The Series C round was led by Index Ventures, which has previously backed the likes of Revolut and Roblox. Andreessen Horowitz, the YC Continuity Fund, and LocalGlobe all invested in the deal that values the business at $1.6 billion having raised at $400 million in August. Further participation in the round came from Original Capital, Backend Capital and Contrary Capital.

Pave will also acquire Advanced-HR from Morgan Stanley, which manages compensation mapping company Option Impact, as part of the deal. The company is planning to double down on Europe as part of the funding round.

Schulman said getting more private company data was crucial to the success of Pave and that there were still plenty of gaps to fill. He said the business was “on a quest to fill these holes because this platform is supremely valuable for the ecosystem.”

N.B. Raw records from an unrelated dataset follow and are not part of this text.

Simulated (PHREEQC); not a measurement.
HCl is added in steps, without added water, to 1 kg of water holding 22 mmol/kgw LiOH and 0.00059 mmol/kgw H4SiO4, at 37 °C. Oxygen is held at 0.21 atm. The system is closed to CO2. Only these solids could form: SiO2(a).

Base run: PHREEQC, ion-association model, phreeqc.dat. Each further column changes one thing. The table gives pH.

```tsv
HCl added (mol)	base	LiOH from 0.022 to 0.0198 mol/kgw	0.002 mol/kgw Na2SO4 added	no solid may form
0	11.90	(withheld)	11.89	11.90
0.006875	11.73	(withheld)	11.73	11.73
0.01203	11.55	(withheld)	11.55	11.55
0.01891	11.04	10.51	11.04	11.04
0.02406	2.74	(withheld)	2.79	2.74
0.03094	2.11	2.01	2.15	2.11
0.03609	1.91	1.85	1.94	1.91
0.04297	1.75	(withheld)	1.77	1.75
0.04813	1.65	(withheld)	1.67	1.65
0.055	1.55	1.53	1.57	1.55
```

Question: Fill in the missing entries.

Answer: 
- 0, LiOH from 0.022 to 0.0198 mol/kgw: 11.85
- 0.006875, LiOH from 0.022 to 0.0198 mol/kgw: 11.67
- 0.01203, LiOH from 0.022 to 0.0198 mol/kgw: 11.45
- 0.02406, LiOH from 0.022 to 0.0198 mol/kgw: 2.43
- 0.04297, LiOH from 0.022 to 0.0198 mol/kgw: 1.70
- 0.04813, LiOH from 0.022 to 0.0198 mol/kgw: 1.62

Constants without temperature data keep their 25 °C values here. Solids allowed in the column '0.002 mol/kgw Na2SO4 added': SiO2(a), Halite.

Pave has raised $163 million to date in less than three years, but this round was more difficult than earlier fundraising, Schulman said.

“Investors care more about efficient growth, rather than growth at all costs so it was a different dynamic to the past with more focus on s.”

Pave aims to grow its team to around 250 staff by the end of this year, increasing to over 300 in 2023. Schulman was more bullish about the company’s prospects rather than its new unicorn status.

“I care about the fact that there are 8 billion people in the world with 4 billion in the labour market and a lot of it is a guessing game on compensation,” he added. “It makes me excited that it’s our addressable market, this is a small step on our journey, we want to be a trillion-dollar business one day.”